Tag: TVOD

  • How do viewers engage with OTT videos

    MUMBAI: Akamai Technologies, a cloud delivery platform, has released new research demonstrating how quality of video resolution and playback affects viewers’ engagement with and loyalty to over-the-top (OTT) video streaming services. Conveyed through advanced biometric measurement tools including facial coding and skin conductance, the findings underscore the importance of delivering consistent, high-quality video across any OTT business model.

    Akamai research measures viewers’ physical and emotional reactions to buffering and low-quality video; shows disengaged viewers in both free and subscription-based (SVoD & AVoD) models.

    According to the study conducted by third-party research firm Sensum, viewers disengage with emotive storylines and react negatively to low-quality streaming incidents like buffering regardless of the brand or interest in the content. The research shows negative emotions increase 16 per cent while engagement decreases nearly 20 per cent as a result of these poor experiences. The survey also demonstrates that 76 per cent of participants say they would stop using a service if issues such as buffering occurred several times.

    “This unique research shows there is no place for low-quality video in any streaming business model,” said Akamai director of product marketing, media solutions, Ian Munford.

    “The premium online video market is extremely competitive; the battle for revenue share is intense and subscriber acquisition costs are increasing, making differentiators like quality of experience more important than ever. Service providers cannot take risks with streaming experiences that are compromised by low resolution or buffering. They must provide consistent, high-quality experiences to help retain subscribers and reduce acquisition costs.”

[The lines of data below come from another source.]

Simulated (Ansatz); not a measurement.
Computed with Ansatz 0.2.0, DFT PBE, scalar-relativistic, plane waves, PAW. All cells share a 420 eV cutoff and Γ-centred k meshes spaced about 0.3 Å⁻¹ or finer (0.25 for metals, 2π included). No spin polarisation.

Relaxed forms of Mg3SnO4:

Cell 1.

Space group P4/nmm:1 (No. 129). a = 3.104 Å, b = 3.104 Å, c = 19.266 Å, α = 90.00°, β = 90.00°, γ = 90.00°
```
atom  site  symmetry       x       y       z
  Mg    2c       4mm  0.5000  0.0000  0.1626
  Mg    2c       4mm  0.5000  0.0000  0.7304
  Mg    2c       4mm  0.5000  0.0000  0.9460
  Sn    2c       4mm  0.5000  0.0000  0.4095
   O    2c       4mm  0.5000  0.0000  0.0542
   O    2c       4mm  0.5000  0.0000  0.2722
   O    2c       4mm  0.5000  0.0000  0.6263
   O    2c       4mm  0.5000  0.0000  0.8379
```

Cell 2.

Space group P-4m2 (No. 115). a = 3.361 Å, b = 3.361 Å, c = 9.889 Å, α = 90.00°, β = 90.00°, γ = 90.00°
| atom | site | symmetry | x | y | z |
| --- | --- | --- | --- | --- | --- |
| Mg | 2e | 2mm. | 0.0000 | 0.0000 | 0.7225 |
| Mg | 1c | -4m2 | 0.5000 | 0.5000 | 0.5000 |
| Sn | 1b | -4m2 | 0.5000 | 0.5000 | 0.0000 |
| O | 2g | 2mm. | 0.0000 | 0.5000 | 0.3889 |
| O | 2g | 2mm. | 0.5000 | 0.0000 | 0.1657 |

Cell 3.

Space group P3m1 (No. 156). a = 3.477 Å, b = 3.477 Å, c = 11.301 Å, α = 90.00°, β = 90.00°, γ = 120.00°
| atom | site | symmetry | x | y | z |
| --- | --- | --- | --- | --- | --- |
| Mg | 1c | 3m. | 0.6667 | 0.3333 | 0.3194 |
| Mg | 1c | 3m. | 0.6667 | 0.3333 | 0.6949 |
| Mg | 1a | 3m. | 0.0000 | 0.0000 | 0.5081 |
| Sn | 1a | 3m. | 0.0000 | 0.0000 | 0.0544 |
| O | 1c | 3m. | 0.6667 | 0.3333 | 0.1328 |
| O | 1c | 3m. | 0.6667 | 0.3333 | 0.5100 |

    The research also found:

    Subscription video-on-demand (SVoD) brands lose the most engagement due to buffering while transactional video-on-demand (TVoD) models suffer the most negative impact to brand loyalty if delivering low-quality experiences.
    High-resolution video content with emotive storylines improve viewer engagement by more than 10 per cent

    When buffering begins:
    Happiness drops 14 per cent
    Negative emotions (disgust and sadness) increase by an average of eight per cent
    Viewers’ feeling of surprise increases 27 per cent
    Attention drops by three per cent and focus decreases by eight per cent

    The study, one of the most comprehensive of its nature ever conducted, used a variety of testing procedures including sensory, implicit and explicit responses from more than 1,200 participants. All tests carried out adhered to the Video Quality Experts Group (VQEG) standards to ensure results could not be contaminated. Akamai also created fictitious brands to remove any previous emotional association with the business models and used the same content across all the brands to nullify the impact of content type on the respondents.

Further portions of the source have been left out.